Mona Lisa and the Blood Moon is a telekinetic trip of style but not much substance

Carrie on a frisky, strung-out weekend in New Orleans”: arty thriller Mona Lisa and the Blood Moon borrows some familiar supernatural tropes, says Eliza Janssen, and has juuust enough style and sick beats to get away with it.

The light of a full moon makes people stranger: who knows why? Maybe it’s just been baked into us through centuries of superstition, giving us some subliminal permission to let go of our inhibitions and romp in the darkness.
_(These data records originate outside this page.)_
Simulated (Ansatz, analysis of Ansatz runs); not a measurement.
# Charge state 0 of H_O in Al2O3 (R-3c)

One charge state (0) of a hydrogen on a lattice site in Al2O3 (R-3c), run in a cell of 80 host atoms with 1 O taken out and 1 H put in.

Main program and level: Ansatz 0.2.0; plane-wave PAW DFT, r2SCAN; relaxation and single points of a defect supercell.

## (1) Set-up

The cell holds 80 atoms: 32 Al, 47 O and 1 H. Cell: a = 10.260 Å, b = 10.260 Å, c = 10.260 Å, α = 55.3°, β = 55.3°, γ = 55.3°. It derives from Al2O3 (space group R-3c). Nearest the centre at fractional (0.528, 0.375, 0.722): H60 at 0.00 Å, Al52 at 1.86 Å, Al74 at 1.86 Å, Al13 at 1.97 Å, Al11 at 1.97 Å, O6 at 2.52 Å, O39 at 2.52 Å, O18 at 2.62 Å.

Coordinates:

There’s no doubt that there is something truly supernatural going on in Mona Lisa and the Blood Moon, but it’s hard to say whether the titular telekinetic’s powers are tied to the big orb in the sky at all, as it goes from pure white to a portentous shade of red. We meet her in a psych ward, under the “care” of an abusive nurse when she quickly snaps out of catatonia and bites back. Is the moon to blame, or has Mona Lisa (Jeon Jong-Seo) awoken purely because we, the audience, are watching her?

Director Ana Lily Amirpour introduced herself to the international arthouse with the impossibly cool Iranian vampire flick A Girl Walks Home Alone At Night, then dipped in critical esteem just a bit with The Bad Batch, another story of an embattled loner in a sick genre setting. Her third feature takes itself a bit less seriously than those hip horror films, but it also relies on some tropes and character dynamics you’ve certainly seen before—resulting in something less original than Amirpour’s other works.

There’s the Good Cop (Craig Robinson) haunted by his mind-controlled encounter with Mona Lisa; the lonely emo kid (Evan Whitten) with whom she falls into a Boy And His Monster relationship; and the sex worker with a heart of gold (Kate Hudson) who takes Mona Lisa under her wing. She for one blames all the oncoming violence and mayhem on the current lunar cycle. “I knew something freaky was gonna happen tonight”, Hudson’s pole dancer purrs after seeing proof of Mona Lisa’s unexplained abilities: “with the full moon, I like, feel it in my ovaries.”

Me? I think Mona Lisa’s power, and the film’s most succulent themes, are derived from the fact that she’s barely a character at all. With no memory of her real name or where she came from, she wanders from the asylum through a bayou and into New Orleans’ most noisy, touristy quarter. Everyone she encounters immediately measures her up for what they can inflict upon her: greasy frat bros want to hit on her, the cops want to cuff her, and Hudson, herself a woman bitterly profiting off the male gaze, sees the super-powered stranger as a moneymaking venture. Jong-seo plays the protagonist as a mirror, darkly projecting the unkindness of strangers back into their faces whilst not seeming to want anything for herself but survival.

Spongelike, she’s able to hover from one situation to the next without really developing a sense of autonomy, which is effectively sad but not especially energising in terms of story. She seems to appreciate humanity’s decency through Hudson’s son, a fellow neglected child and kindred soul, and a tatted-up sleaze played by Ed Skrein returns in the film’s third act as a surprisingly sweet and supportive character.

But through Amirpour’s aloof, edgy style, Mona Lisa is always a cipher, and her initial insights on the human race aren’t elaborated upon beyond her first, bloody encounter with Robinson’s terrified cop. Before manipulating him to shoot himself in the leg, she asks him icily, “do you like people? Why?” The movie almost delves into misanthropy itself with a later scene of violence against Hudson, which feels like distasteful and disproportionate comeuppance.

The soundtrack, full of sweaty, thumping alt-dance beats is a real highlight. Italian composers Daniele Luppi and Bottin keep that nocturnal, N’awleans vibe centred, making the threatening scenes a little lighter and the slower, daytime sequences blip by like necessary breathing space. Were it not for Amirpour’s good taste and laid-back visual style, the film’s straightforward (anti-climactic, even) ending could’ve made this whole project an overfamiliar missed opportunity—Carrie, but on a frisky strung-out weekend in the South.

Under the moonlight, though, it all looks and sounds like an exhilarating, trendy trip. As long as that’s what you’re looking for in Amirpour’s shadowy reflection of a main character.